Shunroku Taya

A stigmatic, second-order, double-focusing mass spectrometer

Abstract A double-focusing mass spectrometer of second order was constructed and the focusing property was examined. The ion optical system was determined by computer calculations in order to correct all second-order image aberrations. In the calculations the influences of the fringing field were taken into account. This ion optical system has velocity focusing, radial focusing and axial focusing properties. The instrument is composed of an electric toroidal sector ( r e = 212 mm, φ e = 85.2°, c = 0.5, ρ′ = −106 mm), and a uniform magnetic sector of non-zero entrance and exit angles ( r m = 200 mm, φ m = 90°, ϵ′ = 30°, ϵ″ = −10°). In experimental results, a maximum resolving power of 83 000 at 10% valley separation, and a total transmission of 43% were obtained. Axial focusing action and correction of the crescent shape resulting from second-order aberrations were observed from the shape of spectral lines taken on photographic plates.

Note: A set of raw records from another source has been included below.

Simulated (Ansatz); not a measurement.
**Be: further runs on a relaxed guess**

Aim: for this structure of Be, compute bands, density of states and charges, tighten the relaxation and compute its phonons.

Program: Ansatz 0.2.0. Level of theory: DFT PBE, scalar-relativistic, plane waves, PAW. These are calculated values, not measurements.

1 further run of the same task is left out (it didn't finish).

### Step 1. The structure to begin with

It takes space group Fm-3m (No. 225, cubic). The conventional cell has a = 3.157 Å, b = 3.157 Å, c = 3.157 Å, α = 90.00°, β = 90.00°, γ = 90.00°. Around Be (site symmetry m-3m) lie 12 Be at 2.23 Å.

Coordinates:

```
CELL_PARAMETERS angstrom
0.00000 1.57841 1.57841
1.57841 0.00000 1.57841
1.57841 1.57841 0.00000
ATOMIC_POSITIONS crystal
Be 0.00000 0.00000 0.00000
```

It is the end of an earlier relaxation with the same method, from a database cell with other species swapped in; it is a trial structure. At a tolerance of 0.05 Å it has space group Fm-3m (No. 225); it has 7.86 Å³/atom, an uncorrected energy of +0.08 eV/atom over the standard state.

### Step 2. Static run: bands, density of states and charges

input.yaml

A triple focusing mass separator

Abstract A new type of a mass separator having a large transmission rate was constructed. It is composed of a Wien filter with a magnetic entrance angle ( L w = 36 cm, α 1 = 28°, G m = 6 cm, G e = 3 cm) and an electric spherical sector ( ϕ e = 30°, r e = 18 cm, G s = 6 cm). This separator has radial, axial and velocity focusing, i.e. simultaneous triple focusing properties. An optinum resolution of 120 and transmission rate of 68% are obtained at the ion source and collector slit widths of S i = 3 mm, S c = 1 mm.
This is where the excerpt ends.